There are TONS of unspoken tasks for a data migration. Here are the top three based on recent client work.

I’m a data consultant, freelance digital asset manager, & indie developer. I’ve led several multi-system data migrations for nonprofits, cultural heritage, film and media, and creatives.

(1) Network Admin. When you migrate data, your ecosystem typically looks like: a virtual server, the SQL database that lives there, a public and/or private facing database portal staff use, and network security measures like a firewall and VPN. This intel is often not written down or in other words: no one knows who “owns the server.” And there’s usually no IT person dedicated to your CMS/DAMS. So when you migrate a CMS/DAMS you have to find out what your ecosystem looks like, who has the IP address and password/usernames to root access, and more.

(2) System Architecture. Developers who make the CMS/DAMS write documentation about what the system looks like, how to export data, how to configure it, etc. These docs are notoriously ambiguous. They don’t tell you the developer codes for the archival DACS hierarchy field that staff see on the database portal for example. And staff working inside the CMS/DAMS often don’t have an IT background so dev docs are hard to read.

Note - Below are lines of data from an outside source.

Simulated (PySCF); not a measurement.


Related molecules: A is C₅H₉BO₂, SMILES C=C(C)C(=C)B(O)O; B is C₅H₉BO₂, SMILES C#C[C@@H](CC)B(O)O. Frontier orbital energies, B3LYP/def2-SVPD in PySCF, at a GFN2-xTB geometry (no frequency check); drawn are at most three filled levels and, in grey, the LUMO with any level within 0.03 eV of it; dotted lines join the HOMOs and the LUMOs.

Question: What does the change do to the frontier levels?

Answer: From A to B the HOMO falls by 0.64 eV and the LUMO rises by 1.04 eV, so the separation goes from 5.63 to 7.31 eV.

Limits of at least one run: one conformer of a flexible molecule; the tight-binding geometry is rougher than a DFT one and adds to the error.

(3) Technical Writer. CMS/DAMS is not just the database, it’s the server stack, the network security, and the new needs of the next database you’re moving to. Staff who work inside a CMS/DAMS or even a dedicated IT person for that database won’t necessarily have full-stack developer knowledge. When you migrate data, you often need to sandbox (test and play what works), and scour the internet for leads on how to use your old system so you can move to a new one.